Best Value
How do you put a dollar value on experience? After all, that's what a car like this all about – experience. Whether it's cruising with your special someone down the boulevard during sunset or storming up a mountain pass on a solitary morning, the F-Type can deliver emotional driving in spades. If you're looking for experience on a budget, though, you've come to the wrong place – the bargain lot is down the street. But despite the pricey cost of admission, there's still a fair shake to be found if you deftly play the trims and options sheets.
We found our ideal F-Type in the guise of a 340-horsepower, six-cylinder engine, six-speed manual tranmission convertible. While there more potent options out there as well as a loss-leader four-cylinder, the 340-horse V6 nicely bridges the gap between performance and affordability: about $15,000 cheaper than the only-slightly-faster 380-hp V6, and yet only about $8,000 more than the meager four-cylinder, whose character feels out of place in such an emotive car. As for the choice of stick-shift and convertible, well, life's short, so we're going to let the sun shine in while we change gears ourselves. Here's the lowdown on our top-down F-Type:
- Model: 2018 Jaguar F-Type Convertible
- Engine: 3.0-liter supercharged six-cylinder
- Output: 340 hp / 332 lb-ft of torque
- Transmission: Six-speed manual
- Drivetrain: Rear-wheel drive
- Fuel Economy: 16 City / 24 Hwy
- Options: Climate Package 1 ($1,380 dual-zone climate control, heated steering wheel, heated seats, heated windshield), Blind-spot monitoring and rear cross-traffic alert ($460)

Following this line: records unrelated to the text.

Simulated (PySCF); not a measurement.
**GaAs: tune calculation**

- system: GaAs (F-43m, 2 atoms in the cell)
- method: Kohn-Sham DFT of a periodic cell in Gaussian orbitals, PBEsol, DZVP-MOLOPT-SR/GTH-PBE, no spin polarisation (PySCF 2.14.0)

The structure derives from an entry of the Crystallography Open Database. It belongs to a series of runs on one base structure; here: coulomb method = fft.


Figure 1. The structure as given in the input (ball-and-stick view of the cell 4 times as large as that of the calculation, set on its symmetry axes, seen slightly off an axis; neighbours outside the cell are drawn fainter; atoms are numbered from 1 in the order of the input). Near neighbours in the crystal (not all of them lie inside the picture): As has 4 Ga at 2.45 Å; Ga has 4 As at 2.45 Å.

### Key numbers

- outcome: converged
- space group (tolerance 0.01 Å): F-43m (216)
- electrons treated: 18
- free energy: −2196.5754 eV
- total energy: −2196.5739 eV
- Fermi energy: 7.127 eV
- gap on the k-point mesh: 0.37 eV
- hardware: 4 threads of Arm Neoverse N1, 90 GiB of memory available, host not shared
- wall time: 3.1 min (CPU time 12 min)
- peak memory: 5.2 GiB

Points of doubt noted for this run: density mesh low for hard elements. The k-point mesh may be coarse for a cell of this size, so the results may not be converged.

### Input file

- Base Price: $72,095 (including a $995 destination charge)
- Best Value Price: $73,935
Performance
Backing up the supermodel looks of the F-Type is performance hardware that runs the gamut from a 300-hp four-cylinder to a honking V8 with 575 angry ponies chomping at the bit. Regardless of cylinder count, the F-Type delivers a driving experience that's as visceral and engaging as a round of bullfighting.
Acting as price-leader is the 2.0-liter turbocharged four-cylinder that's packing 296 hp and 295 pound-feet of torque. This is the first time that Jaguar has built a sports car with less than six cylinders, so, naturally, we harbored a bit of trepidation concerning this bite-sized powerplant. Luckily, our concerns were mostly unwarranted. Of particular note was the impressive amount of torque, which helped push the F-Type to 60 mph in just 5.4 seconds – a figure comparable to the base 340-hp V6 that had heretofore been the entry-level source of motivation. Credit for this gusto can also be attributable to the featherweight nature of the four-pot. It measures in at 115 pounds lighter than the six-cylinder variant, and, as anyone who has shed some pounds will attest, this kind of weight loss isn't insignificant. All told, a four-cylinder F-Type gives up surprisingly little to its extra-cylinder brethren.
The supercharged V6 is available in three levels of performance, ranging from 340 to 400 hp. The V6 is the only way to get a genuine six-speed manual; all other engines are solely offered with an eight-speed automatic transmission. The 340- and 380-hp versions of the blown V6 have been around since the F-Type first hit the scene, so we're familiar with their overall excellence. The 400-hp 400 Sport model, though, is a new, one-year-only special that wrings out another 20 horses. With just the almost-negligible power increase and little else to differentiate it, the here-and-gone 400 Sport should make for an interesting Barrett-Jackson featured listing 30 years from now.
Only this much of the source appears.